What is the least common multiple of #2#, #3# and #5# ?

2 Answers
Oct 16, 2017

Showing you how to reason it out without having to do loads of calculations.

Explanation:

Any multiple of 5 will have as the last digit either 0 or 5.

The value of 5 is odd. Consequently any number with the last digit of 5 must also be odd. Thus 2 will not divide into any number that has 5 as the last digit. That only leaves a number with the last digit being 0.

20 is exactly divisible by 5 but not 3
30 is divisible by all.

So the Least Common Multiple (LCM) is 30.

Oct 19, 2017

The least common multiple of #2#, #3# and #5# is #30#.

Explanation:

The numbers #2#, #3# and #5# are distinct prime numbers, so they have no common factor larger than #1#.

As a result, the least number which is a multiple of all of them is their product:

#2 * 3 * 5 = 30#

More generally, given any list of numbers you can find their least common multiple by finding the least common multiple of the first pair of numbers, then the least common multiple of that and the next number, etc.

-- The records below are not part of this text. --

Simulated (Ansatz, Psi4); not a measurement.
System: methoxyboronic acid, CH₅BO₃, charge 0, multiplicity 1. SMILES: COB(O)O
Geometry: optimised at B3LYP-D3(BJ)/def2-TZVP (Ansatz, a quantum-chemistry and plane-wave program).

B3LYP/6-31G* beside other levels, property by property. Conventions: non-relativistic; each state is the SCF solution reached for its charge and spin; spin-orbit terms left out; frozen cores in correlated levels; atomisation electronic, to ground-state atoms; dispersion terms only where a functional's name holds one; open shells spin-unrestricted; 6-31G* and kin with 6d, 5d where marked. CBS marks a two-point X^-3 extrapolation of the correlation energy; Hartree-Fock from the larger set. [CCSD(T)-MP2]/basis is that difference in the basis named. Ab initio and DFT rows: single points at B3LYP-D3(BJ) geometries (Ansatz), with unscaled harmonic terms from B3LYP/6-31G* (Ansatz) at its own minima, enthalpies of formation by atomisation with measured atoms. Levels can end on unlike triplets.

So in our example, the least common multiple of #2# and #3# is #2*3 = 6# (since #2# and #3# have no common factor larger than #1#). Then the least common multiple of #6# and #5# is #6 * 5 = 30# (since #6# and #5# have no common factor larger than #1#).

To find the least common multiple of two composite numbers you can either factor them first and combine the distinct factors or find their greatest common factor (GCF) by some other means and divide their product by that.